Guernsey Qrops provider Concept Group says HM Revenue & Customs is singling out the jurisdiction after it published a rule that led to over 300 of the island’s Qrops being cut from its list of registered schemes.
In April, Guernsey lawmakers introduced new rules to address HMRC concerns that Qrops treated residents and non-residents differently for tax purposes. The new regime, known as S157E, has no tax charges on contributions, growth or benefits for residents or non-residents.
In March, HMRC published rules for Qrops that came into force on April 6 and, despite the Guernsey changes, later removed 309 of the island’s Qrops from its list of registered schemes.
A recent HMRC amendment to the new Qrops rules, set to come into force on May 25, says the S157E schemes “must not be open to non-residents of Guernsey” to be considered a Qrops.

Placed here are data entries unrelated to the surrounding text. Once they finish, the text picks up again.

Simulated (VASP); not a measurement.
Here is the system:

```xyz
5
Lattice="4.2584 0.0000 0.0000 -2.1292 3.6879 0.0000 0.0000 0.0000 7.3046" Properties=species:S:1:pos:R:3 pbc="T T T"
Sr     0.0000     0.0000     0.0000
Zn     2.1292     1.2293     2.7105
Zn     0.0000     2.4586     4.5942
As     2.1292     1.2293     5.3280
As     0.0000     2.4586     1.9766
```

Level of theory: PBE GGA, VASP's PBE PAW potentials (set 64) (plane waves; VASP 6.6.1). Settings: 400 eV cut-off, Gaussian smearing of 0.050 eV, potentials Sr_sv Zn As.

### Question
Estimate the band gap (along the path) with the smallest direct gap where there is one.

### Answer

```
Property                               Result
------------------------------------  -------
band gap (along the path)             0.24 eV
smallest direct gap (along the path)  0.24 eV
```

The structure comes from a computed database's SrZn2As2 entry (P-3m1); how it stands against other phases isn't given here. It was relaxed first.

An explanatory note to the amendment says a lack of relief on contributions and a 20 per cent tax charge for residents transferring into S157Es means they are, in practice, a vehicle for non-residents and “would encourage transfers from UK schemes primarily for tax reasons”.
Concept Group managing director Roger Berry is a member of the Guernsey Association of Pension Providers and chairs its sub-committee on Qrops. He says: “The legislation was designed to be in line with the rules HMRC brought in. This amendment specifically targets this legislation within this one jurisdiction.”
Worldwide Financial Planning IFA Nick McBreen says: “Guernsey was pushing the envelope with its legislation so it is no surprise this has happened.”